When you write a vector as \begin{bmatrix} 3 \\ 2 \end{bmatrix}, you
are quietly using the standard basis: "3 steps along
\hat{\imath}, 2 along \hat{\jmath}." The
numbers 3 and 2 are the
coordinates of the vector in that basis — the weights of the unique
linear combination
that reaches it.
Choose a different
basis and
the very same point gets different coordinates. The arrow in space hasn't moved — only
the yardsticks we measure it against have changed.
An example: line up with the data
Suppose three points happen to lie on the line y = x:
(1,1), (2,2) and
(3,3). In the standard basis each needs two numbers, and the bare
pairs don't obviously shout "we are collinear".
Now measure against a basis aligned with the line — one vector pointing along it, one
across it:
\vec{b}_1 = \begin{bmatrix} 1 \\ 1 \end{bmatrix}, \qquad \vec{b}_2 = \begin{bmatrix} -1 \\ 1 \end{bmatrix}.
Every point on the line is (k, k) = k\,\vec{b}_1 + 0\,\vec{b}_2, so
its coordinates in this basis are simply
(1,1) \to (1, 0), \qquad (2,2) \to (2, 0), \qquad (3,3) \to (3, 0).

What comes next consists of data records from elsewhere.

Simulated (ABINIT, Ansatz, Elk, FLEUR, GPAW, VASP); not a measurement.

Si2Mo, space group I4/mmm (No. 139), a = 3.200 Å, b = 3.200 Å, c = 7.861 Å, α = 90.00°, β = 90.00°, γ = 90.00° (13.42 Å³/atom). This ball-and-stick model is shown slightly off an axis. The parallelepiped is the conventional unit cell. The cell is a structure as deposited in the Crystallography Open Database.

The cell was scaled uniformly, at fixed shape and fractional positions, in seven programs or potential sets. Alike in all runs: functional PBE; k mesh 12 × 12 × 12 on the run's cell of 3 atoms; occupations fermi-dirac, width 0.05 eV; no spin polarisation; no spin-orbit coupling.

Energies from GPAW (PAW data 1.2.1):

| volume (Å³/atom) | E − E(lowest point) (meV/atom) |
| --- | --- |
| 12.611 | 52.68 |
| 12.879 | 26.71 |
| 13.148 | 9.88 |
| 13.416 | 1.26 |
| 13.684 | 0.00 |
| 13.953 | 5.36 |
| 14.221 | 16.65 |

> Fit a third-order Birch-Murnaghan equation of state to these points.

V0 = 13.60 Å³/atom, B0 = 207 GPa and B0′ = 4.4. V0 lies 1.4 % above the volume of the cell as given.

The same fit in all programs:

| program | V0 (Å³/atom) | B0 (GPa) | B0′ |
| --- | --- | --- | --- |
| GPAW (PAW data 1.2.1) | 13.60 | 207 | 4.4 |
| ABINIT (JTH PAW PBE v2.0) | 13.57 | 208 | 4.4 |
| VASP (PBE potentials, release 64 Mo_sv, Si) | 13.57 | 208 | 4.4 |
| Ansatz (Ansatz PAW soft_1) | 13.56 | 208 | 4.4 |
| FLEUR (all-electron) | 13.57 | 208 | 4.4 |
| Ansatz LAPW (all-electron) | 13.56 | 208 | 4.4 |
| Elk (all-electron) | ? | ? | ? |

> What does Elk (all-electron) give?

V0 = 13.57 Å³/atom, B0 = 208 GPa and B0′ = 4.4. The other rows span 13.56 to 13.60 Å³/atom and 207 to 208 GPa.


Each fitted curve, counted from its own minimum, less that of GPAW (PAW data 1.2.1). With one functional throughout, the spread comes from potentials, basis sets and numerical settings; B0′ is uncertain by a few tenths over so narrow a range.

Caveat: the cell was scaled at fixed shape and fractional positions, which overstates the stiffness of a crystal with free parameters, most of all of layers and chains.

The second coordinate is always zero. In the aligned basis the data is
secretly one-dimensional — a single number now pins down each point, and that fact leaps off
the page where the original (x, y) pairs hid it. The same move tames
a tilted ellipse (align the axes with it and its equation collapses to
\tfrac{x'^2}{a^2} + \tfrac{y'^2}{b^2} = 1), and finding the basis
that flattens a whole cloud of data this way is exactly what principal component analysis does.